WJEC wants you to describe dynamic equilibrium, predict the effect of changing conditions using Le Chatelier's principle, define acids and bases by the Bronsted-Lowry model, distinguish strong from weak acids, and carry out acid-base titration calculations.

The answer

Dynamic equilibrium

Le Chatelier's principle

Bronsted-Lowry acids and bases

A Bronsted-Lowry acid is a proton ( $\text{H}^+$ ) donor; a base is a proton acceptor. When an acid donates a proton, the species left is its conjugate base, so acids and bases come in conjugate pairs, for example $\text{HCl}/\text{Cl}^-$ .
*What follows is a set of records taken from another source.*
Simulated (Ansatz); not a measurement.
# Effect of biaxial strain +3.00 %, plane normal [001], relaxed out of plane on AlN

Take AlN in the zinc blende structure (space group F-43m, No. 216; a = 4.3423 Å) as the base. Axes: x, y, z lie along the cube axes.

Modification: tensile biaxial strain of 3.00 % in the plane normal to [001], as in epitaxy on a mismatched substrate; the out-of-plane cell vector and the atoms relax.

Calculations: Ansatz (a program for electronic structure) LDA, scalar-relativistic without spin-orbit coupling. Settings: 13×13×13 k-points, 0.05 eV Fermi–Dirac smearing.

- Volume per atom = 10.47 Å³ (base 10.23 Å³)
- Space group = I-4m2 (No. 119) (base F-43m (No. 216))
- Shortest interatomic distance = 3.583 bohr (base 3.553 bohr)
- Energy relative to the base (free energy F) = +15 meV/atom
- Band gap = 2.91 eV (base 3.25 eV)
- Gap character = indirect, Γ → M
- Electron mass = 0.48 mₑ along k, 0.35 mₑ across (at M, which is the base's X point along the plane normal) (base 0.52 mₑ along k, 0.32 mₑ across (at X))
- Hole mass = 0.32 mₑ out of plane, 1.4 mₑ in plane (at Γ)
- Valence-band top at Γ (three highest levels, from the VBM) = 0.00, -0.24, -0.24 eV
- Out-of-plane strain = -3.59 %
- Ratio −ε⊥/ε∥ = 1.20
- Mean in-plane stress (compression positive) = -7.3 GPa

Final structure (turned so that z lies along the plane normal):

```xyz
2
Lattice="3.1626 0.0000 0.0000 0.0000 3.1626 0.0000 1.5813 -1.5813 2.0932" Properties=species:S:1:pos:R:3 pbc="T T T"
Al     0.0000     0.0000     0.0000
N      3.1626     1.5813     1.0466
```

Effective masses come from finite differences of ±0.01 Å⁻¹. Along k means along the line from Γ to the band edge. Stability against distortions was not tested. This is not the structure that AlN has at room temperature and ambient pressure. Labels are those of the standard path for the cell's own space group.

A strong acid fully dissociates ( $\text{HCl} \rightarrow \text{H}^+ + \text{Cl}^-$ ); a weak acid only partially dissociates ( $\text{CH}_3\text{COOH} \rightleftharpoons \text{CH}_3\text{COO}^- + \text{H}^+$ ), establishing an equilibrium.

Acid-base titrations

Finding an unknown acid concentration

A $25.0$ cm $^3$ sample of sulfuric acid is neutralised by $30.0$ cm $^3$ of $0.200$ mol dm $^{-3}$ sodium hydroxide. Find the acid concentration.

step 1 Balanced equation

$\text{H}_2\text{SO}_4 + 2\text{NaOH} \rightarrow \text{Na}_2\text{SO}_4 + 2\text{H}_2\text{O}$ .

step 2 Moles of base

$n(\text{NaOH}) = 0.200 \times (30.0/1000) = 6.00 \times 10^{-3}$ mol.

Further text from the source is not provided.